Recently, someone here in the UK asked me what was going on with the SPD. Many Britons know Germany’s Social Democratic Party from history lessons where the SPD first appears as the pragmatist who builds the Weimar Republic and defends it against the communists, and then as a tragic heroine who courageously opposes the Nazis and perishes in the process. “And now?” asked the Brit. He said he's been reading so often lately that the party is in decline.
British politicians are also closely monitoring the SPD's situation. Its UK counterpiece, the Labour Party under Prime Minister Keir Starmer, is trying to draw its own lessons. Like the SPD, it is a governing party, but like the SPD, it is lagging behind a newer, right-wing party in the polls, which is increasingly outperforming it as the voice of workers. Reform UK is currently leading the polls with 34 percent, Far ahead of Labour with 25 percent, and the Conservatives with 15 percent.
Because many in the Labour Party refuse to accept this new reality, a Labour MP set out to explore the shocking case of a social democratic party elsewhere. Labour MP Jake Richards went on a “fact-finding trip” through Germany and found “uncanny and sort of haunting similarities between the SPD’s predicament and what might happen unless this government delivers.”
Richards also travelled to the former East Germany and discovered that the SPD was talking about topics that didn’t resonate with people. Former Chancellor Olaf Scholz (SPD) “ran as a chancellor focused on the transition to a green economy, on growth, on housebuilding," he told his colleagues, warning: “their vote share essentially halved in four years.”
Richards argued it's important to robustly address issues like migration, social spending, and crime without being “sent off to Siberia” by one's own colleagues. Parties must address what their own constituents are demanding: “People aren’t wrong when they say that they’re worried about immigration. People aren’t wrong when they feel like the welfare state is not fair.”
The SPD case has become a cautionary tale, told across the English Channel and language barriers. From my chronological bird's eye view as a historian, the situation looks no less grim. The SPD plummeted to 13 percent in a poll earlier this week. What was described in the media as a “low” only becomes clear in its full scale when one looks further back.

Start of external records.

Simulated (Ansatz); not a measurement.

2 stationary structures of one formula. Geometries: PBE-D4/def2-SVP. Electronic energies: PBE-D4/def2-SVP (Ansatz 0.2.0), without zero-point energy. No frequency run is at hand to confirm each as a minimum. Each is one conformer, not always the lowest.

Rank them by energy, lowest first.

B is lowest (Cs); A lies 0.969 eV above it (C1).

The SPD is Germany’s oldest political party and can trace its roots back far into the 19th century. The last time it fell below its current polling level in an election was in 1887, almost 140 years ago. Back then, it won only 10 percent of the vote, but was on the rise. So, you could justifiably say we currently have the most unpopular SPD of all time.
It's hard to imagine that no one, especially within the SPD itself, is aware that this has long since ceased to be about poll numbers, but rather about the very existence of the party. And yet the self-destruction continues unperturbed. At the SPD party conference in late June, Alexander Schweitzer, the SPD Minister-President of Rhineland-Palatinate, described his party as the “democratic centre,” despite the fact that it is now only voted for by a small minority.
Because there's little else the deeply divided SPD can agree on at the moment, the party conference decided not to change its own course or at least begin a period of self-criticism, but to advocate for the preparation of proceedings to ban the rightwing AfD. Instead of working on itself, the SPD wants to ban the largest opposition party, which received almost twice as many votes in the aforementioned poll, with 24 percent. SPD leader Lars Klingbeil sees his "historic task" as fighting the competition legally, not as a matter of preserving the self-preservation of Germany's oldest party, for which he was entrusted with responsibility.
According to the regular poll ARD DeutschlandTrend, the top issue for voters remains by far “immigration/asylum”. Yet this wasn’t much of a topic at the party conference — although delegates nevertheless called for a reversal of some of the tougher asylum legislation, which was recently decided upon by the democratically elected Bundestag.
The zeitgeist has largely moved away from such positions. The SPD, the Greens, and the Left Party now share only slightly more than a third of the electorate between them.
Yet, with one decision after another, the SPD is detaching itself from the lives and thoughts of its former core voters, and it doesn't even realise it. Of course, there's room for left-wing politics on the party spectrum, just not in the “centre,” but rather on the left, where the Greens and The Left already hold their places. People warn that you can’t out-AfD the AfD, but doesn't the same apply to the left end of the political range? The SPD is no better at left-wing politics than explicitly left-wing parties that originated as such, specifically to provide alternatives to a then-centrist SPD.
If the SPD continues like this, it will destroy itself. Now, you could say that it doesn't matter. But it should to everyone who values democracy. When the SPD was still one of (West) Germany’s two major parties, it championed the interests of the “little man.” These included things like decent working conditions and wages, fairer access to educational opportunities, women's rights, and the dignity of work, regardless of the professional field and class.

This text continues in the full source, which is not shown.